Depends on a lot of things such as how Hot the Environment it is kept in is, how many times it has a sudden power Shutdown rather than a Graceful Shutdown.
Heat is an important factor. How it shuts down really isn't. With a rude shutdown the actuator moves to a "neutral corner" and the platters stop spinning. Nothing bad happens mechanically. THe actuator does not dive into the platters and dig a trench in the recording media.
The risk from a rude shut down is if the drive is in write mode and a few bytes get sprayed across sectors they were not originally targeted for. This can corrupt a file or two on occasion, but unless it is a file important to operation, such as the OS, there is no real danger, and even if those files are important it only means a loss of data. If it sprays across the catalog database you could lose a lot of recordings, so it is not highly recommended to yank the power cord, but will it hurt the drive mechanically or electrically? Categorically, no.
There are now hard drives designed for use in DVRs that run 24/7. I would say most drives last around 5 years but could go on for 7 or 8 years depending on the factors stated above and other factors such as dependable noise free electricity.
The jury is still out on whether a drive has a shorter life expectancy if it regularly shuts down, or if it continues to spin. Either scenario has the potential for mechanical failure; for one, the bearings wear out faster, for the other the inertia of spinup and spindown may be even worse. No one really knows.
"Noise-free electricity" most certainly has nothing to do with it; AC is reduced to DC in every power supply, which means all spikes or frequencies much above zero Hz are completely filtered out. When noise becomes a problem is when the filter caps dry out letting ripple and other noise through, but it will play hell with your microprocessor long before your HDD will ever notice it. The early warning sign that your PS may be letting noise into the system is that the device reboots regularly. IOW, you have larger problems long before things can deteriorate to the level of threatening the chips in the HBA or HDD.
The most definitive information is in a Google white paper (which you can google--I did) which did a comprehensive study of thousands of HDDs over an 8-year period in an enterprise environment where they are running all the time. The original report second-hand was that HDDs, after a few-month infant mortality period where many die, fail at a rate of about 8% per year, compounded. That means a HDD on its 2nd birthday will have a 16% chance of failure within the coming year, and that a HDD on its 3rd birthday will have a 24% chance of failure in the coming year, and so on, which means that once a drive gets beyond 5 years old, it has about a 50-50 chance of living to its 6th birthday, and if it makes it to 8 years, it has about a 25% chance of making it to 9 years old. It also means that a new drive has much less of a chance of ever making it that far.
But if you read the white paper carefully (again, I did), the results are not as clear, and are not quite as easy to pin down. Google seems to say that a HDD will have a "significant chance" of failing between 3-5 years. But what is "significant"? 10%? 30%?

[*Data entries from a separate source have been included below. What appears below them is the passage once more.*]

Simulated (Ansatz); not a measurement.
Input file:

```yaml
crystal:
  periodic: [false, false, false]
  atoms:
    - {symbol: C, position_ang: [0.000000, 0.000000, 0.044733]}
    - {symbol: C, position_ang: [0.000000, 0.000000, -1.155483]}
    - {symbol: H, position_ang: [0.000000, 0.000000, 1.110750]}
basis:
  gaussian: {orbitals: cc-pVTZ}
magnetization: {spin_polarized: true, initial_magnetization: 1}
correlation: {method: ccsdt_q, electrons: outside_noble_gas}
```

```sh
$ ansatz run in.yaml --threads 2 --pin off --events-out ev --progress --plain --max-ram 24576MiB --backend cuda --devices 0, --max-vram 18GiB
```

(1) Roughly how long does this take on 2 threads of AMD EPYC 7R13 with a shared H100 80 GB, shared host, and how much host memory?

Regardless, this has no impact or preventative replacement, which seems to make little sense in most applications and even less sense in a DVR application. The only similar scenario that might make sense is retiring a 3 to 4 year-old HDD, say, in September, just before the new fall season begins. But that entails swapping drives if you want to go back (a Thermaltake helps if that is what is decided).
Also, who made the drive and what type of drive is it.
According to the Google study, really not so much. Every drive manufacturer (and I think there are really only 3 left) has had a run of problematic drives on occasion, but generally they are all about the same as far as shelf life. HDDS don't have "types". They run at different rotational speeds (in a DVR slower is actually better because of the heat factor), they have different chips in the controllers, they have different capacities, buffer sizes and physical sizes, but they all work in pretty much exactly the same way. Those designed for media applications don't do thermal calibration the same way, but those not designed for media will last just as long; its just that they will never perform well even out of the box in a DVR scenario.
The Power Supply will probably go first on most DVRs which Mimics a Bad Hard Drive.
Actually, the HDD will probably has a life expectancy twice the normal HDD. It has no moving parts, for one thing. HDDs wear out over time; either the actuator sticks or dies, a bearing sticks, the recording surface flakes off, or there is a catastrophic failure of an electronic component. PS's degrade slowly, and then eventually die from a power surge or catastrophic failure of the voltage regulator. But the average life of a PS is still longer by far; its a solid state device while a HDD is mainly a mechanical device. But you are correct in that a degrading PS with drying filter caps will often present very much in the same way (spontaneous hangs and reboots) as a dying HDD.
Actually Richie, I Think The Worst Threat To a HDD is Annoyingly-Improper Capitalization.